Checkpoint frequency is not clear

It’s not entirely clear to me how checkpoint_freq interacts with some of the rllib parameters, such as num_workers and other parallel parameters, rollout_fragment_length, and train_batch_size. I’ve run some long experiments and believed I was creating regular checkpoints, but after finishing, I realized that it was not checkpointing. This was particularly irksome for some of my runs which did not end “cleanly”, so there was no checkpoint at all (I have set checkpoint_at_end to True).

My experiments run for 1 million episodes with a hard horizon of 200. I’m on a compute node with 72 processors, so I have set num_workers to 71, rollout_fragment_length is 200, and train_batch_size is 1000. I set my checkpoint_freq to 100_000, expecting to get 11 checkpoints (1 for each step along the way and a final one at the end). However, I don’t get a single checkpoint except for the one at the end (if my experiment ended before the compute node died).
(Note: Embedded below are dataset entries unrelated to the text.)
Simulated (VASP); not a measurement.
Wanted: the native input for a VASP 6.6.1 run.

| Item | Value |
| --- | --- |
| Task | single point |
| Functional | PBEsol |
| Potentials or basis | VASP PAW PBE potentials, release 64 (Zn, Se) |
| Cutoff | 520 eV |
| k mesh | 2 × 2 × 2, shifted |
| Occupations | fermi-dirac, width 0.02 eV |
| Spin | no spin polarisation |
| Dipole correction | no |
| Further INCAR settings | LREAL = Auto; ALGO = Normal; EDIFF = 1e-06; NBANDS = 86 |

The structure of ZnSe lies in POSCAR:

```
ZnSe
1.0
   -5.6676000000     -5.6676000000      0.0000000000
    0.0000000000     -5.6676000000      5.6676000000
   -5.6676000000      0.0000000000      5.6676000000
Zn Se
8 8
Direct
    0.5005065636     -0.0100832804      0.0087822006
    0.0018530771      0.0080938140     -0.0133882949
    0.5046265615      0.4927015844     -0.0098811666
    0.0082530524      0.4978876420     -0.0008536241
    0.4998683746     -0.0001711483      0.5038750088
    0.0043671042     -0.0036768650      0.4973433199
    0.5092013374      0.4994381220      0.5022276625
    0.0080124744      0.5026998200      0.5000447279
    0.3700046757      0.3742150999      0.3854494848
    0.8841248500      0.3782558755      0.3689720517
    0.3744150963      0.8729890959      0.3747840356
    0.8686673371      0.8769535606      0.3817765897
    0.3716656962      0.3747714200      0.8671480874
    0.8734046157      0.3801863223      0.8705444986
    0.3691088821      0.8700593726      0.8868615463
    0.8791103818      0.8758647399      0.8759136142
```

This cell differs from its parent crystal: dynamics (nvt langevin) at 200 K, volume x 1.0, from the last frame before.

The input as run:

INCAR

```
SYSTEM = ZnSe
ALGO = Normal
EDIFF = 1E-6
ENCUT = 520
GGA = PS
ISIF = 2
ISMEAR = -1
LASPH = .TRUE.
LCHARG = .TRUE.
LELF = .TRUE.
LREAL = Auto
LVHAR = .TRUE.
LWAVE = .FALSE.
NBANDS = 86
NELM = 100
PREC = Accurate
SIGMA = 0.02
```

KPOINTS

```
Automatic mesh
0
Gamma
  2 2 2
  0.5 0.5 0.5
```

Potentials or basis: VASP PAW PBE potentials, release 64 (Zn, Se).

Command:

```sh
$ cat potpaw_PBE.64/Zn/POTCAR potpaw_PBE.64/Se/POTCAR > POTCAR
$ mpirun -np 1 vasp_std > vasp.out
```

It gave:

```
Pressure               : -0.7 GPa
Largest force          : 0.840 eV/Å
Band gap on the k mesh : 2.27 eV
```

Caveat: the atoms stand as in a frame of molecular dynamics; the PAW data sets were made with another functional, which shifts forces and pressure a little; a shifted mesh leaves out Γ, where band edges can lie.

This is super strange, and the API docs are vague because it’s not obvious to me what constitutes a “training iteration”. So I’ve been playing around with the parallel and batch config, and here are some numbers:

+ -------------- + --------------- + ------- + ------- + ----------------------- + ------------------- + ----------------- + ------------------------------- + 
| episodes total | checkpoint freq | horizon | workers | rollout fragment length | training batch size | checkpoint at end | resulting number of checkpoints | 
+ -------------- + --------------- + ------- + ------- + ----------------------- + ------------------- + ----------------- + ------------------------------- + 
| 1e6            | 100             | 1       | 71      | 200                     | 1000                | True              | 1                               |
| 1e6            | 10              | 1       | 71      | 200                     | 1000                | True              | 2                               |
| 1e6            | 5               | 1       | 71      | 200                     | 1000                | True              | 3                               |
| 1e6            | 1               | 1       | 71      | 200                     | 1000                | True              | 13                              |
| 10             | 1               | 1       | 1       | 200                     | 1000                | True              | 1                               |
| 100            | 1               | 1       | 1       | 200                     | 1000                | True              | 1                               |
| 10             | 1               | 200     | 1       | 200                     | 200                 | False             | 2                               |
| 100            | 1               | 200     | 1       | 200                     | 200                 | False             | 5                               |
| 100            | 1               | 200     | 1       | 200                     | 1000                | False             | 4                               |
| 100            | 1               | 200     | 71      | 200                     | 1000                | False             | 2                               |
+ -------------- + --------------- + ------- + ------- + ----------------------- + ------------------- + ----------------- + ------------------------------- +

It’s not clear to me exactly how to interpret these numbers into a usable understanding for setting checkpoint_freq, but I provide them here because maybe it is clear to someone else.

Anyways, does anyone have any insights on how to understand checkpoint_freq? For my experiments, I’m just going to set it to 1, but it would be nice to have a better understanding.

Hi @rusu24edward,

Interesting results. What is your tune stopping criteria? When does your environment return done for an episode? Is it after a fixed or variable number of steps? Which RL algorithm are you using to train?

Hi @mannyv, the tune stopping criteria is the number of episodes. The env does not return done, which is why I have a fixed horizon. These results are all using A2C.

Hey @rusu24edward , indeed strange. This could also be a Tune bug.
An iteration for A2C would actually just be: Gather the train_batch_size in data (concat’d from the n workers, which are each producing rollout chunks of 200 len) and do the update, then broadcast the weights back to all workers.

Also, what’s your min_iter_time_s value and how long are your trials (1M episodes) on average?

Hi @sven1977, min_iter_time_s is the default, which I believe is 30 seconds. My trials take around 2.5 hours to fully run.

Could you provide a self-sufficient reproduction script? It’s hard to tell what exactly is causing the checkpoints not to get created from this distance.
Thanks @rusu24edward !

As a software developer, I appreciate the value of reproducible scripts. However, this is difficult to do for many users, especially when using a software like RLlib which boasts integration with so many other packages. This is made even more challenging when running in a distributed mode because computer architecture and hardware means so much more. I’m sure you know all this already, and I’m saying it hear to show that I appreciate the struggle. I am not able to provide a self-sufficient script because it’s not valuable enough for me to go through all the work of reproducing this on an easier environment. This is a small bug for me, an annoyance, and not critical to my workflow.

Perhaps if ray provided debug logs, I could run it with debug on and send you the logs, but that’s the best I can do for this problem.